Review: Mad Max
In keeping with the visual continuity of Mad Max: Fury Road, the second game after the 1990 release on the NES finally landed on consoles and PC. A huge playing area, dusty and rough car chases, a rich customization level for vehicle and the promise of total immersion in a grim universe is what to expect, but is it well made?
The first thing that will strike when you launch Mad Max is the multiple influences that jumps right in your face. Shadow of Mordor, Far Cry 4, Batman Arkham… one thing is sure, Avalanche Studios is not redefining the open world genre, at least not on the surface. The studio (that is known for its Just Cause franchise) honors Miller’s masterpiece, with magnificent panoramas, bluffing sandstorms realism or even in the diversity of stages.

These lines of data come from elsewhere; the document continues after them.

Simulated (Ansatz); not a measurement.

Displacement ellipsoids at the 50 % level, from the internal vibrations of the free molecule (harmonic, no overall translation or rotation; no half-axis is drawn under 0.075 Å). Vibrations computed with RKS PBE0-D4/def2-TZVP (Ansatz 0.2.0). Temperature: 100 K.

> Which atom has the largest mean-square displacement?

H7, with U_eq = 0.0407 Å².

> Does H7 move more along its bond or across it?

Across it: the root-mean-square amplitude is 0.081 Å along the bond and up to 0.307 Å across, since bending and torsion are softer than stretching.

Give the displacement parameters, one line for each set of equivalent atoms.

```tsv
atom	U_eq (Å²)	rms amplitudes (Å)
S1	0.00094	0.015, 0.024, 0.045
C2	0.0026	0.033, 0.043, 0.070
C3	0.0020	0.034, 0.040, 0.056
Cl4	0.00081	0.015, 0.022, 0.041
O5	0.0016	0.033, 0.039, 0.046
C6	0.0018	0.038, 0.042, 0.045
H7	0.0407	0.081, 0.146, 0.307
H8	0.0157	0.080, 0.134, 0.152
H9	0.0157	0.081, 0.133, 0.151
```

As one would expect, Mad Max revolves mainly around the vehicles you can drive, the Magnum Opus. From the opening cinematic, you are attacked by War Boys who strip you down of your gear, your V8 Interceptor, but at least not without a fight, as you gruesomely chainsaw their leader’s forehead that goes by the name of Scabrous Scrotus (who in the spirit of this year’s movie, is Immortan Joe’s third, psychotic son). Not the kind of person to give up, Max continues on foot searching for his beloved car, and meets a sort of Gollum infused Hunchback of Notre Dame mechanic called Chumbucket. This one peculiar character shows him the way to building the prefect vehicle for Max’s needs, called the Magnum Opus which will almost be the game’s second main character. And thus begins Max’s long journey to find enough upgrades for his newest wheeled stallion, to make the journey to the promised Plains of Silence where he aims to seek refuge and redemption for his sins.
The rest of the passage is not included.